Accuracy of stellar parameters of exoplanet-host stars determined from asteroseismology

TL;DR

This study assesses how accurately asteroseismology can determine fundamental stellar parameters of exoplanet-host stars, highlighting the impact of method choice and mode number on uncertainties, which affects planetary radius estimates.

Contribution

It provides a detailed analysis of uncertainties in stellar parameters derived from asteroseismology, considering different comparison methods and mode counts, for the first time quantifying degeneracies and limits.

Findings

Uncertainties in stellar mass can reach up to 7%.
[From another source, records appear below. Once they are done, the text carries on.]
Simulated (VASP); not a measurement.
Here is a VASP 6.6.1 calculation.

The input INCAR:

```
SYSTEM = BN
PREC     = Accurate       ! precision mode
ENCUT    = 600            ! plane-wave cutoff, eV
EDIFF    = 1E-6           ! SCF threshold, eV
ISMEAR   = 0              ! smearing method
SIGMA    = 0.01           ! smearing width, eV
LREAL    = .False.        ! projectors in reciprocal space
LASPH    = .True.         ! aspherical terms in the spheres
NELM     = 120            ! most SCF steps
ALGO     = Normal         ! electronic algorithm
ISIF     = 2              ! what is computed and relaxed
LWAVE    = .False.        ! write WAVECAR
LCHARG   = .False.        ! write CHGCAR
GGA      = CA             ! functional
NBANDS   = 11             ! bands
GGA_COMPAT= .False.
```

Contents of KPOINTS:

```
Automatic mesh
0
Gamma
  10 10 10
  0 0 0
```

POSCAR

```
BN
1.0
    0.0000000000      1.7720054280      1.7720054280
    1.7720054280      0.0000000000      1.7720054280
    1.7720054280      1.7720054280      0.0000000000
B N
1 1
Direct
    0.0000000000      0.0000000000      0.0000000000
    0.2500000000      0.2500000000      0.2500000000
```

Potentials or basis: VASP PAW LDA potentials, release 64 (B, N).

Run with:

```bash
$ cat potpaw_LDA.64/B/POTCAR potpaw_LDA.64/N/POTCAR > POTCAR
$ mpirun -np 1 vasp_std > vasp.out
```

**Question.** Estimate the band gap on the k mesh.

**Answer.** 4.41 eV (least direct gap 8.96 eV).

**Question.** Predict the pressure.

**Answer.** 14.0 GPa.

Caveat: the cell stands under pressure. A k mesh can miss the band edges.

Luminosity uncertainties can exceed 10%.

Radius uncertainties are generally below 3%.

Abstract

In the context of the space-based mission CoRoT, devoted to asteroseismology and search for planet transits, we analyse the accuracy of fundamental stellar parameters (mass, radius, luminosity) that can be obtained from asteroseismological data.} Our work is motivated by the large uncertainties on planetary radius determination of transiting planets which are mainly due to uncertainties on the stellar parameters. Our goal is to analyse uncertainties of fundamental stellar parameters for a given accuracy of oscillation frequency determination. We generate grids of equilibrium models of stars and compute their pulsation spectra based on a linear nonadiabatic stability analysis. Using differents methods of comparison of oscillation mode spectra, we derive uncertainties on fundamental stellar parameters and analyse the effect of varying the number of considered modes.} The limits obtained depend strongly on the adapted method to compare spectra. We find a degeneracy in the stellar parameter solutions, up to a few % in mass (from less than 1% to more than 7% depending on the method used and the number of considered modes), luminosity (from 2% to more than 10%) or radius (from less than 1% to 3%), for a given pulsation spectrum.